Shifting With the Times

THE wonderful thing about humans is our ability to move through time and space, without going anywhere at all.

The ability to think about the past allows us to reflect on experiences, our own or those of others, and to learn from them.

Your author used to wonder at length during his high school history classes about the value of studying history. This was perhaps due to the long lists of dates that he was forced to remember, which were meaningless then and have now been permanently forgotten.

History has nothing to do with memorising dates, and instead has everything to do with the experiences of other people, and the lessons we can learn from them. Easier to remember, much more important, but less often taught.

History is a kind of memory that doesn’t die when people do.

This is pretty remarkable, and if our ability to remember and reflect on the past was the extent of our powers then it would probably be amazing enough. But it goes further.

We can also travel forwards in time.

Our ability to imagine the future allows us to think of things that could happen, and act accordingly. If we foresee disaster, we can prepare in advance. If we imagine being the CEO, the market leader in the industry, or the world’s leading CD distributor, then we can set out to achieve it.

But there is a catch (and you might have guess it).

If shifting through time is our super power, our Kryptonite is that we sometimes get stuck there.

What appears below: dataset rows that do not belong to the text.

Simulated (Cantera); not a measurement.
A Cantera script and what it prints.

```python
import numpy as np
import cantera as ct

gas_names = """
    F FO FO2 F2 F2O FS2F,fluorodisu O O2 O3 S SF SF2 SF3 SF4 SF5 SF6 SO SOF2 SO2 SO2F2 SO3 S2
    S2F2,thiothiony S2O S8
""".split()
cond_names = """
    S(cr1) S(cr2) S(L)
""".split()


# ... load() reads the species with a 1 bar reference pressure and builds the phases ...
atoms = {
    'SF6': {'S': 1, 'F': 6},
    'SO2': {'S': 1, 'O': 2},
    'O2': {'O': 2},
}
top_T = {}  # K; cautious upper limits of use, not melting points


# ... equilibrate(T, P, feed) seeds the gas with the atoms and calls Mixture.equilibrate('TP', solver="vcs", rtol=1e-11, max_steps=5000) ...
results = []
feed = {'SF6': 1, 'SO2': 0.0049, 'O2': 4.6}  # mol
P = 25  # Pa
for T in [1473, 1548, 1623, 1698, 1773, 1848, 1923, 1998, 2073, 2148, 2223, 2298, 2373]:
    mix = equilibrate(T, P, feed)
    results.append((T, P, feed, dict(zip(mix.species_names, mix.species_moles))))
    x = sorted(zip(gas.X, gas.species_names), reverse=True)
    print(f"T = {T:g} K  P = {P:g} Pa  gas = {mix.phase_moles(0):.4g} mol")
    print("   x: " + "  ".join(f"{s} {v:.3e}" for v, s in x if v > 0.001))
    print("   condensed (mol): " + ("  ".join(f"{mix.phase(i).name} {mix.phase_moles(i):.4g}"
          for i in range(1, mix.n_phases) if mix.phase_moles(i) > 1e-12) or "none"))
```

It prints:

Hatred and anger can lead us to constantly replay a past event. Not because we are trying to find the lesson, but because we are simply stuck in time. Stuck in time. Stuck in time.

While getting stuck in the past is counterproductive, it can be even more disasterous to hold on to an impossible future.

Why would anybody do this you ask?

We’re not sure, but it happens all the time. An example from the early Internet days is Napster and the record industry. By its very existence, Napster proved that peer-to-peer file sharing was possible, and not just possible but popular with consumers.

This changed everything.

The future that many firms had imagined evaporated, but many held on to it. In fact, instead of changing their view of the future, many firms launched law suits to try and protect their CD distribution business.